AWS Lambda
Orchestrate Polars Cloud queries using AWS-native serverless infrastructure through EventBridge and Lambda. This section details how to implement scheduled query execution without infrastructure management by submitting workloads to Polars Cloud via Lambda functions while leveraging AWS Secrets Manager for secure credential handling.
Tip
Submitting a query does not require for the process submitting it to remain alive if the Polars Cloud compute context is *not* built as a regular Python
context manager.
Lambda function
The first hurdle is providing an environment including Polars
dependencies to the Lambda function;
this can be done in various ways, all documented by AWS
here. The most commonly used
approach is via
creating a zip
package including dependencies.
The code for the lambda function can be boiled down to the following (pseudo-code):
import boto3
import polars as pl
import polars_cloud as pc
client = boto3.client("secretsmanager")
# authenticate to polars cloud with the secrets created above
pc.authenticate(
client_id=client.get_secret_value(SecretId="<SECRET>").get("SecretString"),
client_secret=client.get_secret_value(SecretId="<SECRET>").get("SecretString"),
)
# define the compute context
cc = pc.ComputeContext(cpus=2, memory=4)
# submit the query
pl.scan_csv(...).remote(cc).sink_parquet(...)
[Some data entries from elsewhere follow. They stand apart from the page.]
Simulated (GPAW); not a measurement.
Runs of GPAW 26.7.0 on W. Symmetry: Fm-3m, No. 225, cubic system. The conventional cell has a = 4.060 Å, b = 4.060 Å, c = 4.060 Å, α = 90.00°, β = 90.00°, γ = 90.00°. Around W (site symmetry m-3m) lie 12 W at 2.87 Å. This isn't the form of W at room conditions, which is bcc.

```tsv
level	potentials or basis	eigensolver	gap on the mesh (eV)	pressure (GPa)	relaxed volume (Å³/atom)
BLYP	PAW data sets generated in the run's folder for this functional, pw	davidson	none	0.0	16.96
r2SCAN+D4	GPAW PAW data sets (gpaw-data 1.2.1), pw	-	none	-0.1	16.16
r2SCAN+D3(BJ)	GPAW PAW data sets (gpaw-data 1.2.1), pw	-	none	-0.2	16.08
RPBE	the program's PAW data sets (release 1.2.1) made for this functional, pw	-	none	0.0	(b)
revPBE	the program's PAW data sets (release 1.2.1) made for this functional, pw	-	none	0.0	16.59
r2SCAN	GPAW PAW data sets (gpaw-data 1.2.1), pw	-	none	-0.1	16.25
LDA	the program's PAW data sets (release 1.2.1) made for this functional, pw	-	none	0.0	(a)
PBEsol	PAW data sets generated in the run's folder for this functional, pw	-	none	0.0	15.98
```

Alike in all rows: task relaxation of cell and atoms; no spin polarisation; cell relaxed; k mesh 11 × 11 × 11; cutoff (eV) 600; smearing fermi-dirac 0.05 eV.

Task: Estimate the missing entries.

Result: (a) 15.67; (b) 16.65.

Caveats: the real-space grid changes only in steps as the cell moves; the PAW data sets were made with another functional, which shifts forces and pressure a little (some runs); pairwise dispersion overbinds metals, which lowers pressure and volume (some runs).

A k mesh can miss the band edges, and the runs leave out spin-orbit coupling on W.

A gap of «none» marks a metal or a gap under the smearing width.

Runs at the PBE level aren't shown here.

Once the query is submitted the Lambda will gracefully exit, leaving the rest of the handling to Polars Cloud.
Triggering rule
Since we are here not using any dedicated orchestrator infrastructure (like Airflow for instance) we can instead generate triggering rules in AWS EventBridge. Rules can be defined via the AWS Console (point-and-click) or via the AWS CLI, as documented here. A simple CRON rule should be enough to trigger your query to run at given interval.